Strong electronic correlations and Fermi surface reconstruction in the quasi-one dimensional iron superconductor BaFe2S3

TL;DR

This study investigates the electronic correlations and Fermi surface changes in BaFe2S3, revealing enhanced correlations at zero pressure and Fermi surface reconstruction driven by correlations, which differ from other iron superconductors.

Contribution

It provides new insights into the correlation strength and Fermi surface evolution in BaFe2S3, highlighting differences from other iron superconductors and the role of electronic correlations.

Findings

Correlations are strongly enhanced at zero pressure.

Fermi surface is reconstructed by electronic correlations.

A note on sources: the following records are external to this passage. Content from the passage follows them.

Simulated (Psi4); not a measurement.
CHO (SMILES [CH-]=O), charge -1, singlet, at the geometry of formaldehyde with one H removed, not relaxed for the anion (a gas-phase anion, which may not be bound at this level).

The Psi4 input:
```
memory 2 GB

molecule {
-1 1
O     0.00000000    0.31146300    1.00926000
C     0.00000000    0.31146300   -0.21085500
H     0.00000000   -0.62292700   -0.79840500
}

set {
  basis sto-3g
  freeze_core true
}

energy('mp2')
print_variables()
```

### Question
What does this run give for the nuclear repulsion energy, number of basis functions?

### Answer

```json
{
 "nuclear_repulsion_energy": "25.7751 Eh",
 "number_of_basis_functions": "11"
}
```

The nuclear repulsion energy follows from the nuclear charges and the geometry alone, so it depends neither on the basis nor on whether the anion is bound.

Superconductivity emerges under pressure with similar correlation strength to other iron superconductors.

Abstract

BaFe2S3 is a special iron superconductor with two-leg ladder structure which can help to unravel the role played by the electronic correlations in high-Tc superconductivity. At zero pressure it is insulating with stripe antiferromagnetic (AF) order and superconductivity emerges under pressure. We use a slave-spin technique to analyze the strength of the local correlations in BaFe2S3. We find that at the pressure at which the superconductivity appears the electronic correlations in BaFe2S3 are similar to the ones measured in other iron superconductors. However, at zero pressure the strength of the correlations is strongly enhanced, being particularly severe for the two orbitals with the largest weight at the Fermi level what invalidates nesting as the mechanism for AF. The system is not a Mott insulator at zero temperature, but these two orbitals with mass enhancements m* ~ 12-15 will become incoherent at higher temperatures. Different from what happens in other iron superconductors, at both pressures, the Fermi surface is reconstructed by the electronic correlations.